After another bruising defeat increased the pressure on David Wagner, Connor Southwell and Paddy Davitt discussed the Norwich City head coach, Stuart Webber’s impending exit and trouble behind the scenes at Carrow Road.

PD: It was end of the line stuff at Sunderland. It's hard to escape that as a head coach in charge of Norwich City he probably has reached the end of his usefulness, and it's now increasingly about the 'what next', and who's framing that.

Seventeenth in the table as we stand is a long way short of having a group of players under a head coach who are capable of challenging for promotion.

In the manner of it, again, you know the fact that they even went ahead against someone. It wasn't a situation like midweek, Middlesbrough or some of the other games where they're trying to make up ground and you can see the brittleness and the lack of confidence. No, they actually got their noses in front having had to dig in.

In terms of what you want as an away team, they managed to soak up what Sunderland were offering in that first quarter and then scored a very good goal on the counter. Even in that setting where you were 1-0 up, creating one or two chances thereafter, they were not able to even get to half-time ahead.

The second half was everything that is wrong with it in terms of the lack of energy, intensity, lack of ideas, again, this feeling that he's just throwing players into the mix now. I mean they ended up with Adam Idah, Hwang, Nunez, Borja Sainz and Onel Hernandez there on the pitch. You end up with Kenny McLean at centre back and he's involved sadly in the in the match-sealing penalty.

We spoke to David after the game and he looked a beaten man. I've said that after the game immediately just his body language, so downcast. So downbeat. Avoiding eye contact when he was responding to questions. Everything that isn't normally him, he normally is such a positive enthusiastic character. He looked beaten, really.

 So of course he'll plod on until he's told otherwise, but it increasingly feels, with Blackburn at Carrow Road now to come a week today, it's when rather than if.

CS: David Wagner came out after the game and described it as an OK performance. That feels generous to me.

It's similar collapses in different ways, similar performances in similar ways, similar deficiencies in similar ways. Their away form, as we've spoken about, is horrendous.

I think increasingly people are just wondering when somebody at Norwich City is going to wake up and realise what they're in at the moment, because for every day that this goes on and limps on, every day that passes is an acceptance of where they're at, whether that's the intention or not.

Is that credible? Is that a position that can hold at this moment in time, with Norwich City's form as bad as it is at this moment in time?

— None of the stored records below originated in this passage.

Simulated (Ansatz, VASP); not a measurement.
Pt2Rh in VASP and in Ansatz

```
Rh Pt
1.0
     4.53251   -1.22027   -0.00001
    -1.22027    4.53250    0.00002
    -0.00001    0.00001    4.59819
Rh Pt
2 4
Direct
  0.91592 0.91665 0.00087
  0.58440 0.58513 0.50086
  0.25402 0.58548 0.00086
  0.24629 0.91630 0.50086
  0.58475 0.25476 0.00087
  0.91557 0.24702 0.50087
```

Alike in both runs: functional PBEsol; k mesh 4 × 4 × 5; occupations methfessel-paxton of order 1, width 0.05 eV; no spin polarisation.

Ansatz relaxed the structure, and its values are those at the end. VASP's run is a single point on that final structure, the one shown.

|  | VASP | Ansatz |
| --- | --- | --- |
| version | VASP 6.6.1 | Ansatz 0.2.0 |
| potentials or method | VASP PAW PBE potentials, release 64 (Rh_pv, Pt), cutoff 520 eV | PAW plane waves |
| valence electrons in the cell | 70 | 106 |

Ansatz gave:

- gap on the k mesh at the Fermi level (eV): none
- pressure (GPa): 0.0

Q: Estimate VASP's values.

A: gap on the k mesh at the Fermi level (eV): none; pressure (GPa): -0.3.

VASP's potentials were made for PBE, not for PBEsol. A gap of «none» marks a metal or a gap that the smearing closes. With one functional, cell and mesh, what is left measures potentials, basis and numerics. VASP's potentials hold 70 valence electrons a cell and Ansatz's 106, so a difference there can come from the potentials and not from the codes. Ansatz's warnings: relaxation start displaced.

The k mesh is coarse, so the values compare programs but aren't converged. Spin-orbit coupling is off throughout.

PD: It's a malaise and it has been for two years now, since Stuart Webber sat in a dressing room at Brentford and dispensed with the services of Daniel Farke. From that point onwards on the pitch, and you have to stay off the pitch, it hasn't been good. The product has been failure.

It's going to be a reset because, by definition, Stuart Webber will depart at some point between now and the end of this year, and Ben Knapper will come in. We know about the situation above with the Americans and increasing their shareholding. So there is change, there is change on the way. We are in a period of change, but it feels like it needs a top to bottom reset.